A team of researchers at Los Alamos National Laboratory has developed a novel approach for comparing neural networks. According to the team, this new approach looks within the “black box” of artificial intelligence (AI), and it helps them understand neural network behavior. Neural networks, which recognize patterns within datasets, are used for a wide range of applications like facial recognition systems and autonomous vehicles.
The team presented their paper, “If You’ve Trained One You’ve Trained Them All: Inter-Architecture Similarity Increases With Robustness,” at the Conference on Uncertainty in Artificial Intelligence.
Haydn Jones is a researcher in the Advanced Research in Cyber Systems group at Los Alamos and lead author of the research paper.
Better Understanding Neural Networks
“The artificial intelligence research community doesn’t necessarily have a complete understanding of what neural networks are doing; they give us good results, but we don’t know how or why,” Jones said. “Our new method does a better job of comparing neural networks, which is a crucial step toward better understanding the mathematics behind AI.
The new research will also play a role in helping experts understand the behavior of robust neural networks.
While neural networks are high performance, they are also fragile. Small changes in conditions, such as a partially covered stop sign that’s being processed by an autonomous vehicle, can cause the neural network to misidentify the sign. This means it might never stop, which can prove dangerous.
Adversarial Training Neural Networks
The researchers set out to improve these types of neural networks by looking at ways to improve network robustness. One of the approaches involves “attacking” networks during their training process, where the researchers intentionally introduce aberrations while training the AI to ignore them. The process, which is referred to as adversarial training, makes it harder for the networks to be fooled.
The team applied the new metric of network similarity to adversarially trained neural networks. They were surprised to find that adversarial training causes neural networks in the computer vision domain to converge to similar data representations, no matter the network architecture, as the attack’s magnitude increases.
“We found that when we train neural networks to be robust against adversarial attacks, they begin to do the same things,” Jones said.

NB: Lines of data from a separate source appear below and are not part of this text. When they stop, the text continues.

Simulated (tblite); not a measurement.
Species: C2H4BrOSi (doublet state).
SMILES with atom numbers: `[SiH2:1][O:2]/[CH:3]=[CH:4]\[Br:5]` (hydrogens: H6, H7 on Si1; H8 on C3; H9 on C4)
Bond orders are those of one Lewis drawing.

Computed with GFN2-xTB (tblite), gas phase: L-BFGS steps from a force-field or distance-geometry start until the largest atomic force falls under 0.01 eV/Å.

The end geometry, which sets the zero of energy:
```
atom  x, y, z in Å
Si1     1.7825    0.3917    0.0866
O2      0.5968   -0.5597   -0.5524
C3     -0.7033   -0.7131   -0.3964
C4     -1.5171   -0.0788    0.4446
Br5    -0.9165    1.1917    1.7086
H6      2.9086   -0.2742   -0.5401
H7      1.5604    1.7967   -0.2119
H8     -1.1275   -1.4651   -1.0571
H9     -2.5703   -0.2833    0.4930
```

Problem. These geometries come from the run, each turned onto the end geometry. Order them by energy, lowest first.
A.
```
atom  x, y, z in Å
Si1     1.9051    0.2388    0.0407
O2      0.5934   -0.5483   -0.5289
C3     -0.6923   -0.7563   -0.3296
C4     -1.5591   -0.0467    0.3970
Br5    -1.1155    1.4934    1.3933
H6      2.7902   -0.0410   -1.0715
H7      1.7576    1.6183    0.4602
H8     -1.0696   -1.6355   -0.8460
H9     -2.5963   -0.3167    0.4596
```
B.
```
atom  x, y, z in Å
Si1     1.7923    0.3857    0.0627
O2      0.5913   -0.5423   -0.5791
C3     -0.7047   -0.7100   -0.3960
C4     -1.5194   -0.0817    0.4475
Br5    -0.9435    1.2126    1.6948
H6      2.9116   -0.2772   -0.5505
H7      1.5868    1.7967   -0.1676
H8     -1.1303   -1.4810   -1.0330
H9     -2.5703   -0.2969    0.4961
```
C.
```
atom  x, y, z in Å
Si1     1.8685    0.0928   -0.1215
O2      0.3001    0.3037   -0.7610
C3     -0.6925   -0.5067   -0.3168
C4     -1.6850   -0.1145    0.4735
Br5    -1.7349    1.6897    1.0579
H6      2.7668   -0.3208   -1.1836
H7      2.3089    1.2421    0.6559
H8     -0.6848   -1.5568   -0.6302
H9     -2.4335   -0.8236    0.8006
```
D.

This is not the first time experts have sought to find the perfect architecture for neural networks. However, the new findings demonstrate that the introduction of adversarial training closes the gap substantially, which means the AI research community might not need to explore so many new architectures since it’s now known that adversarial training causes diverse architectures to converge to similar solutions.
“By finding that robust neural networks are similar to each other, we’re making it easier to understand how robust AI might really work,” Jones said. “We might even be uncovering hints as to how perception occurs in humans and other animals.”